Thursday, February 12, 2015
Black metal History Month: Sovereign's "Nailing Shut the Sacrosanct Orifice"
Not to be confused with the doomy band that did a split with Graves at Sea, this west coast black metal outfit has blasted out an impressive first outing, that catches you ear more as the album moves along. The first few songs are blast heavy takes on raw Marduk styled black metal. There is a rawness to the album , but it sounds very dense and polished . All of the instruments stand where they need to be and no one gets buried in the distorted blur of some necro sound. They band even in these more straight forward full frontal assaults still display skill with their instruments. In some of the stomp you can hear a bit of grinding Carcass influence mixed in.

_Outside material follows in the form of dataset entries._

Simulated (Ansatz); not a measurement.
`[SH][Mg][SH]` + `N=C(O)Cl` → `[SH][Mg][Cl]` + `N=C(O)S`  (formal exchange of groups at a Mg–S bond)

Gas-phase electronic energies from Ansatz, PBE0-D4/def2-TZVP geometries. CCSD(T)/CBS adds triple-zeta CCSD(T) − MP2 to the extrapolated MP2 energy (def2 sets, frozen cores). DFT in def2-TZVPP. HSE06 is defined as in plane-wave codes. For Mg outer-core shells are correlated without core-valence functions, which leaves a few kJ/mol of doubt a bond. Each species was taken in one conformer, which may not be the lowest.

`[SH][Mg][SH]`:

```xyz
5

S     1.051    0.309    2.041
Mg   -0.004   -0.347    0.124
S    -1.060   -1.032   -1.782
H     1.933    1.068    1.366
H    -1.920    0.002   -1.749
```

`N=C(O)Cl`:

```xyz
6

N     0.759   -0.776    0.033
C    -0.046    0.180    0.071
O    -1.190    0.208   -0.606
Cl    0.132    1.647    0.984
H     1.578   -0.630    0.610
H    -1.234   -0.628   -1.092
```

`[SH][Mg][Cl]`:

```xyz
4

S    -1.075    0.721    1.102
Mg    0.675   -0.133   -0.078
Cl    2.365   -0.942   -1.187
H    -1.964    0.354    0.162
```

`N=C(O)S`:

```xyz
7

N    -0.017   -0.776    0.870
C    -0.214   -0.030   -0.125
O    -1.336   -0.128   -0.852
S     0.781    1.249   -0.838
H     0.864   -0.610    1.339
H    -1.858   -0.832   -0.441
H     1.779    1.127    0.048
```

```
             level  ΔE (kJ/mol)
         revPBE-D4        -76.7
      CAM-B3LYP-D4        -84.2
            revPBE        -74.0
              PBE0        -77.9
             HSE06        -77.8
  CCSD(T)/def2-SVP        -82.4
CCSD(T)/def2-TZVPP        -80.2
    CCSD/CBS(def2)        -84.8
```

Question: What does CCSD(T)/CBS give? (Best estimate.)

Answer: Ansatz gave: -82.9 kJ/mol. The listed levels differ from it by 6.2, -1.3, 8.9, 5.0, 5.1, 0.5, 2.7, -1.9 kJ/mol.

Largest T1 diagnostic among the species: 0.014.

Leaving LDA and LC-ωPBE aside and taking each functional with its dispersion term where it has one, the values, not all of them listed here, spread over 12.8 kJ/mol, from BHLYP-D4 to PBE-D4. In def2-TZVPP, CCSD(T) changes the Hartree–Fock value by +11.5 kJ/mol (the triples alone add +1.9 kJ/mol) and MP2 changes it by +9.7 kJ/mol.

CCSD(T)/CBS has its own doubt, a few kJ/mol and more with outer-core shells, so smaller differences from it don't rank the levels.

The snarling vocals have a wide ranged of anguish to them , from a demonic squeal to a more death metal grunt. At times they become even as emotive as the vocals in Depressive Black Metal. The pace slows a little on the somewhat Dissection influenced "Heaping Praise Upon a Cataract Sun". The vocals have a harsher rasp to them and the song possesses a powerful pound. This pound continues with an even greater menace though more single minded in it's dynamics on "Knives Coated In Pitch of Terror" that follows. It's not until the following "Sulfurs Cross" that the band really embarks upon more entrancing sonic blasphemies. As dark sense of melody comes in beneath the vocals that are screamed with more conviction.
After a swelling interlude of feedback they soar into "Bared Teeth of the Fog" which sees the band continuing down a more melodic path. Though the song eventually descends into a tempest of blast beats, but manages to stay afloat. There is more of a punk kick to the drive of "Part thy Flesh, Call his Name". That includes backing vocals that features members of Woe, a band Sovereign holds as an influence in some of the more punk like sections.
The darkest moments come as the album closes with the title track that shares much of the same torment as depressive black metal and where that type of emoting is most felt. Overall this is a very dense and heavy piece of American made black metal that latches onto what makes European black metal work so well, leaving most of their punk rock records and Godspeedyoublackemperor albums on the shelf so they can focus on the misanthriopy and spiritual chaos it represents. They do default to blast beats a little too often, so giving it an 8.5, but other than that this is pretty powerful stuff and worth a listen.